GSA Annual Meeting in Phoenix, Arizona, USA - 2019

Paper No. 48-2
Presentation Time: 9:00 AM-5:30 PM

SALT DIAPIRS AND PENETRATIVE STRAIN: HIGH VERTICAL UPLIFT INHIBITS ACCOMMODATION OF PENETRATIVE STRAIN IN COVER ROCKS


BURBERRY, Caroline M. and MENDOZA, Matthew C., Department of Earth & Atmospheric Sciences, University of Nebraska-Lincoln, Lincoln, NE 68588

In sandbox analog models consisting of a brittle cover over silicon (simulating salt), the structures developed and the amount of internal deformation (penetrative strain) that is accommodated within the cover appear to depend heavily on the thickness of the basal silicon/salt layer. This study consists of a series of models where the thickness of the basal layer was varied between 1 cm, 1.5 cm and 2 cm whilst the cover sequence thickness was held constant at 1.5 cm. Each thickness of the basal layer was shortened to 5, 10 and 15% total shortening, resulting in a series of 9 models in all. Results were compared to a previously published reference set of models where the basal silicon layer was only 0.5 cm thick and the cover was still 1.5 cm thick, run by the same lab and shortened to the same amounts.

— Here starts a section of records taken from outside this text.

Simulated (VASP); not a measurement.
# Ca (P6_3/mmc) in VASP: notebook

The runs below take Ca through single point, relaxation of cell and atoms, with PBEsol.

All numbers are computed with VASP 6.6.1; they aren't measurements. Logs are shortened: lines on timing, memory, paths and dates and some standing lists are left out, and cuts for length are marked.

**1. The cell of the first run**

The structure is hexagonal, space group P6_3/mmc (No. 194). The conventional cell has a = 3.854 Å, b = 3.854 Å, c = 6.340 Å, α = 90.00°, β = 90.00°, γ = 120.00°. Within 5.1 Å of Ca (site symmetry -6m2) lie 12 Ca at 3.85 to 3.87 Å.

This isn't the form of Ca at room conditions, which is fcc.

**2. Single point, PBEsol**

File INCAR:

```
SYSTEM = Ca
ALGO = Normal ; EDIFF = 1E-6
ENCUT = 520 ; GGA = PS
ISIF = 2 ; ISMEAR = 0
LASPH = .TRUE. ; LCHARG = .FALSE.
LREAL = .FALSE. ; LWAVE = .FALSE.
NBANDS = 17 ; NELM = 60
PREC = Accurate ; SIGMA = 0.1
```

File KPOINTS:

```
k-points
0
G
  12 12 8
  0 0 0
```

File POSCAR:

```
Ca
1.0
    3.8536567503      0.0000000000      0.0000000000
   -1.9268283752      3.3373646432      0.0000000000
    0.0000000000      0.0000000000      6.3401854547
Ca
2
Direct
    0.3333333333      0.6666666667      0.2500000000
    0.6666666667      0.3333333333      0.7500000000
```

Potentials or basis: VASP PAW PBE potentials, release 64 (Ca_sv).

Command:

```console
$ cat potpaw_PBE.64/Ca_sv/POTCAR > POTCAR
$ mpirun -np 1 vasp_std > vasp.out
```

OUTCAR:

In the reference models, the internal deformation (penetrative strain) reached 10% at the maximum amount of bulk shortening considered in this study. By comparison, the penetrative strain in the models with thicker silicon layers reached approximately 3% at the maximum amount of shortening for all thicknesses of silicon. A further observation is the development of box folds in the reference models, in contrast to the development of large amplitude and long wavelength silicon/salt diapirs in the thick silicon models of this study. We speculate that the thickened silicon is leading to increased vertical strain and less horizontal strain as the structures develop, and that the high amplitude diapirs are creating a barrier to the accommodation of horizontal compression. Thus, the cover is deforming by vertical uplift and folding over the edges of the diapirs, and not by internal accommodation of layer parallel strain. Conversely, the thinnest basal silicon in the reference models is acting as a detachment and a sliding surface for the development of detachment folds rather than high amplitude salt diapirs.

These results have implications for the formation mechanisms and internal deformation of salt-pillow-cored ‘buckle folds’ such as those in the North Sea and deserve to be explored in greater detail by further analog and numerical modeling.